Thursday, 16 January 2025

Tome Thusday: Ghost Writer

 
Hello everyone!
 
Welcome to another fun, cozy mystery review.
 
I like me some of those, particularly when the weather turns a little bit foul in some aspects. There's something so NICE about curling up with a book that deals with, say, crime of some sort, or even Jane Austen (completely other end of the spectrum, I know), as opposed to action and adventure when it's all sunny and nice outside.
 
But I digress.
 
I'm actually working through a backlog of my book list, because I'd been reading these voraciously as last year was drawing to a close, and then of course December happened and I always only do Christmas-themed reviews at that time.
 
And so, more typing fodder now!
 
So hop along for the ride as we return to Salem and a really fun author, Dina Marie, takes us along for a ride with her character, Clara. She's renovating an old house and running into spirits of the deceased, because apparently the renovation is a hobby, and the investigation is her main job now! As you'll see in Ghost Writer.
 
Links to previous related posts can be found at the bottom of the page, as per usual.
 
Although in this case it's just the one, because this is book two in the Salem Cozy Mysteries series, but we're getting there! I'll be reviewing the third book sooner rather than later, but I do have a different one slotted in for next week. 

Anyway, Clara's currently going through her remodel as she's turning the old house into a bed and breakfast scenario, and of course her sister-in-law says she's contesting the well because, obviously. That entire family is bonkers entitled, ah well.

And while Clara's getting along swimmingly with her resident house ghost, William, she gets to meet another spirit rather quickly, wandering into the town's book shop just as there's an event happening with a hometown writer who's gone big, Marlena.

So big, in fact, that she ends up dead before the event's over.

And as a ghost, she goes right after Clara to help her figure out who did it, and to pass on.

Initially reluctant, because Marlena's obnoxious to a fault, Clara relents after William mentions that, no matter what the deceased's faults actually were, she didn't deserve to die.

Which is when she undertakes the case, then.

It first looks like it might have been someone who was jealous of her success from her hometown crew, but with a little investigation, that's quickly off the market.

Things kind of hit a wall until she visits Marlena's childhood home, where the woman who now owns it gives her what she found under a loose floorboard. This includes letters from a married man, as well as a written manuscript by someone called Penelope.

And it turns out, Marlena didn't even write her own bestseller, but Penelope did, and Marlena just stole her book for herself.
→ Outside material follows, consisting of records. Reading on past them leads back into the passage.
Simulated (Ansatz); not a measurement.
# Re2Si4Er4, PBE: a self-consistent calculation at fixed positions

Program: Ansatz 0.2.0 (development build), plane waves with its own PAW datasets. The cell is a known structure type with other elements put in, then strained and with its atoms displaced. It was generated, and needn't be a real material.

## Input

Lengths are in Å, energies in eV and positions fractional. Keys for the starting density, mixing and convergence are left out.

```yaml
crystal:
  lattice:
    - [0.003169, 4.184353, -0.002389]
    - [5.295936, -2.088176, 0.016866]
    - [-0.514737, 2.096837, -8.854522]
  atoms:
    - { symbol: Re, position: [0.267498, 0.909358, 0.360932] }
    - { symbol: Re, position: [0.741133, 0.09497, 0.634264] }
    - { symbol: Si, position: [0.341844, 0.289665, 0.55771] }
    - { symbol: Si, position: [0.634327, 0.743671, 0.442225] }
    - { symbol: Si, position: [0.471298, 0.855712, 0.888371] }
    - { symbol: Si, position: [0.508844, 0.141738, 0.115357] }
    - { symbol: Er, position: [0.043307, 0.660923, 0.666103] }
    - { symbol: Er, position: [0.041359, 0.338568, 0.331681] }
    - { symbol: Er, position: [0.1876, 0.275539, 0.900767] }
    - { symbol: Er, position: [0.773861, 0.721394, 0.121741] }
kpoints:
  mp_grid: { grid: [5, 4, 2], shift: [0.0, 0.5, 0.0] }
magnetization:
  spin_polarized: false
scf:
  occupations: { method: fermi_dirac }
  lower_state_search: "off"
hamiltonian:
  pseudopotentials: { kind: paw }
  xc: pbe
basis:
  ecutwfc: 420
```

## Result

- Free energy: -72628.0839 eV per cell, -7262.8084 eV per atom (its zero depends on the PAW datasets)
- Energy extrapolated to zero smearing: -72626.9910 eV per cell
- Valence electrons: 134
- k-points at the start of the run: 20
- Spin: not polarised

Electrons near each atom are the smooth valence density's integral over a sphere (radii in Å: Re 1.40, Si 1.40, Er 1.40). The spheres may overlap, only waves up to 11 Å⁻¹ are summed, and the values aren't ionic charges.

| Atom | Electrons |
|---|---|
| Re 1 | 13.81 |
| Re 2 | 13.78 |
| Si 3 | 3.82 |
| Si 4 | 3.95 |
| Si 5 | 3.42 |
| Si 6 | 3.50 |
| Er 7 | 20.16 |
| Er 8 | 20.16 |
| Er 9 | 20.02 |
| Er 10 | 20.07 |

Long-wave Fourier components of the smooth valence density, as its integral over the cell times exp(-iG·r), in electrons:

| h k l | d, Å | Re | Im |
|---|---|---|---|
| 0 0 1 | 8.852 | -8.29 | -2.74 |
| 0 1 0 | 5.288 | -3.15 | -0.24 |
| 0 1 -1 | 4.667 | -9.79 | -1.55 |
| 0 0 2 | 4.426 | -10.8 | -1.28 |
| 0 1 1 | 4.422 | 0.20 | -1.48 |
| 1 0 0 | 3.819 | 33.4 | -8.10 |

Disgusted, Clara REALLY wants nothing more to do with her, but after visiting Penelope, who's been in a psych ward for six months (and, therefore, couldn't have murdered Marlena out of spite), it turns out that she could MAYBE help this young woman, who seems so down about what had happened. See, she left a copy of the book with Marlena to edit (Marlena was freelance editing at the time to help pay the bills), but then after finally getting things sorted on the home front, couldn't find Marlena anywhere to get the manuscript back.

At that time, it had already gotten published, and nobody would have believed her over Marlena, who skyrocketed in popularity overnight.

Well, Clara says, I believe you, and I'm going to make this right.

She's righting all sorts of wrongs, our Clara, including one massive one done to her in-house ghost, William, who she finally learns is considered a traitor in history, having been discovered with Confederate secrets in his hands at the time of the Civil war, and hanged for it.

But, during a night they stay at the hotel (because the house is mid-way through repair work), he explains that it was actually the other guy, the one he killed in self-defense, that was the spy, rather than him, but everyone got it all mixed up, and the powerful people set the narrative. 

Clara, who never believed the whole traitor thing in the first place, is also shocked to learn William actually participated in the Underground Railroad, the project where they helped escaped slaves find their way into freedom, so now she's on a mission to somehow clear his name, two hundred years later.

She'll do it just as soon as she meets up with Penelope and her mother - whom she'd visited once before, to learn about Penelope in the first place - and celebrates Penelope finding the original manuscript she mailed to herself, so they can prove it's hers, rather than Marlena's.

Except, Clara's been asking too many questions.

And Penelope's mom makes wigs and has a tattoo like the woman in an incriminating photo from the investigation who's a suspect.

And it turns out Clara REALLY needs to work on self-defense as she's almost killed in her quest for justice, because Penelope's mom is going to do away with her. No one will ever know, no one needs to know.

Except, Penelope can't live like that, so she calls the police, and Clara leaves.

The book ends with Clara telling William that she and the woman who gave her the manuscript from Marlena's old home formed their own book club, and he's invited, and then she turns on the lights for the first time as the electricity's all finished.

And boy oh boy is it a fun way to end things!

In case I didn't mention, I received an advance review copy of this one. But Clara and William are baaaack! And ohmygosh I keep loving them more and more.

Listen, Sebastian, you're cute and all, but #TeamWilliam all the way.

The mystery is very cozy, it kind of works itself out, but what I love the most is how Clara manages to bring the best out of anyone she befriends, living or spirit.

Also I knew there was no way William was a bad guy. I KNEW IT.

This is a charming and enchanting series which I absolutely recommend.